DANBURY — Western Connecticut State University’s Fourth Annual African Film Festival will kick off in February with the screening of a “rags to riches” story of an indigent rural musician who lives in the Congo.

In all, five films – each followed by an open discussion – will be presented at the university’s Student Center Theater, at 181 White Street. The public is invited, and there is no admission charge for any of the screenings.

Rob Whittemore, an associate professor of anthropology at WCSU, is the founder and organizer of the festival, which celebrates Black History Month. “We have put together an interesting and diverse collection of films made by highly talented and sensitive contemporary African artists – films that will appeal to a broad range of individuals in our diverse community,” Professor Whittemore said.

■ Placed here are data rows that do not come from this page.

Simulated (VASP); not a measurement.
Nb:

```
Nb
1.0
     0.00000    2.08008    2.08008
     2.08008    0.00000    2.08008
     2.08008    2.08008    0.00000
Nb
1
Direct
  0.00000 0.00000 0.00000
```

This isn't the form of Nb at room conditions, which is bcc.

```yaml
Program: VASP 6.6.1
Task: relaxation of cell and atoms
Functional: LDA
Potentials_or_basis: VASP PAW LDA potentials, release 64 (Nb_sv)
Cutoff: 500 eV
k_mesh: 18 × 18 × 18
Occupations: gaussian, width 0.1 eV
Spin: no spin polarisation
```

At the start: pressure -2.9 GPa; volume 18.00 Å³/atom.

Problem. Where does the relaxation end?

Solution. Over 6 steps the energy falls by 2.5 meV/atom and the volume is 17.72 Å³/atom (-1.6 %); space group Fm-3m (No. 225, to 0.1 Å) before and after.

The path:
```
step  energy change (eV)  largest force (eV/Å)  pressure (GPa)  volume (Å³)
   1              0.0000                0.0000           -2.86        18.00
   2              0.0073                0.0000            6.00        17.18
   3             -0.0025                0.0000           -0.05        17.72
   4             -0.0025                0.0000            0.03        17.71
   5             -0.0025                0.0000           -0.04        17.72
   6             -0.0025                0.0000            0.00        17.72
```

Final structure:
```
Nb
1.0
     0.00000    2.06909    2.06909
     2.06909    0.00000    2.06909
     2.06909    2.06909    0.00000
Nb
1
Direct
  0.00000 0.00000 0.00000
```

The first presentation, La Vie Est Belle (Life is Rosy), by Mweze Ngangura and Bernard Lamy, stars Papa Wemba, one of the fabled figures of Congolese music. Not only does the movie, made in then-Zaire and Belgium in 1987, celebrate the influence of African music, it also is a lively precursor of commercial or popular cinema for African audiences.

The film, with French and English subtitles, will be shown on Wednesday, February 2, at 3 pm, and again at 7:30 pm on Friday, February 4.

Other films in the series are Allah Tantou (God’s Will), Temetteme (A Snake Around Himself), Rostov-Luanda and Divine Carcasse.

In Allah Tantou, David Achkar re-creates the quest of his assassinated father for Guinean self-reliance. Mr Achkar uses prison letters and home movies to reconstruct his father’s life. The film will be screened at 3 pm on February 9 and at 7:30 on February 11. The film is in French, with English subtitles.

Temetteme and Rostov-Luanda are part of Double Feature Week that includes a family day on February 19. The former film, by Richard Duplock, is about a 12-year-old boy’s flight from farm to the metropolis of Addis Ababa in pursuit of an education, which turns out to be quite different from what he expected. The dates and times are February 16 at 3 pm, February 17 at 7:30 pm and February 19 at 2 pm.

Rostov-Luanda also to be shown on those dates, is writer/director Abderrahmane Sissako’s story of his search for a former comrade who participated in political and technical training in the Soviet Union. While looking for his friend, Sissako makes a greater find – an irrepressibly resilient Africa. The film is in Portuguese and French, with English subtitles.

The series will conclude with Divine Carcasse, an allegory of colonialism using cars as the medium for the message. It is a tale of technology and post-independence relations rooted, says filmaker Dominique Loreau, in “an object [that] passes from hand to hand, changing its meaning according to how we use it. It is a fiction and reality at the same time.”

The picture will be screened at 3 pm on February 23 and at 7:30 on February 25. Divine Carasse is in French, Fon and Yoruba, with English subtitles.